A wider tonal shift began last year and, apparently, nobody told Katy Perry. As the state of the world turned demonstrably darker, her brand of playfulness began to feel trite. Those of us troubled by the rise of fascism at home and abroad were less interested in tales of escapism and more focused on hearing our anxieties echoed back to us. “Sit down, be humble” and “All my friends are dead” were appropriate post-election aphorisms. Pop star aesthetics were similarly affected. Today’s pop stars tend to deal in as-seen-on-Instagram trends or high-fashion and fuck-you-pay-me opulence, á la Taylor Swift’s diamond-filled bathtub and expensive dominatrix look in the “Look What You Made Me Do” video or Dua Lipa’s sophisticated couture. Perry, on the other hand, has always been partial to bright and funky theatrics.

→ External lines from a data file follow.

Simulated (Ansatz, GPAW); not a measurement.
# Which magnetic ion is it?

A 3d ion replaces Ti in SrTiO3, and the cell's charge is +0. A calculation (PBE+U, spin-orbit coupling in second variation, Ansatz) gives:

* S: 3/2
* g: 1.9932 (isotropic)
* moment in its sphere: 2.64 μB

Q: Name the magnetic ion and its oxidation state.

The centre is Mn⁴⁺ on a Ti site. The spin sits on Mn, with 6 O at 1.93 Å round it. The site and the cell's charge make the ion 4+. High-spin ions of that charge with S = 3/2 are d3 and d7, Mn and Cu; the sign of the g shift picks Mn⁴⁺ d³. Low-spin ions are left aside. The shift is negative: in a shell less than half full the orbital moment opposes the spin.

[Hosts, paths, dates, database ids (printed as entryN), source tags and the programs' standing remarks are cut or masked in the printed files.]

Katy Perry The Political Activist probably seemed like the perfect move during the 2016 election, but her flashy efforts fell flat. Perry’s public support of Hillary Clinton read like a business deal rather than a genuine partnership. Her endorsements took form in American flag-emblazoned gowns and an ill-advised Bill-and-Hillary Halloween costume. At the 2017 Grammys, she sang Witness’ lead single, the vaguely political “Chained To The Rhythm,” wearing an armband that spelled out “PERSIST” in rhinestones. Like the album that followed, the performance felt heavy-handed. Witness struggled to repurpose Perry’s brand within 2017’s politically-charged, social media-centric discourse. Every song has an agenda. You can envision the meetings that led to them, as if they were designed in a lab.
“Bon Appétit” features the hot rap trio Migos and draws on tense trap hip-hop beats. “Swish Swish” is Perry’s Nicki Minaj-assisted, meme-ified “diss track”; its music video stars a cast of internet personalities. Promotional stunts for the album were even worse. She served her head on a platter, disguising herself as an experimental art piece at the Whitney Museum. Later on in the release cycle, Perry moved into a colorful apartment monitored by 41 cameras for her “Witness World Wide” livestream.
This forced candor resulted in a ham-fisted version of her early vlogs, a full transition into the new Katy Perry. During the livestream, Perry welcomed celebrity guests into her temporary home. Activities included cooking with Gordon Ramsey, yoga with an actor from Modern Family, playing games with James Corden, drinking tea with RuPaul, and lounging with Sia. The phony social experiment felt like an episode of Keeping Up With The Kardashians: a pageant of celebrity where nothing really happens. Perry’s webcam confessionals were once daily bursts of intimacy for her fans, visual diaries for her to unload the humdrum of fame. Now she’s just trying to kill air time.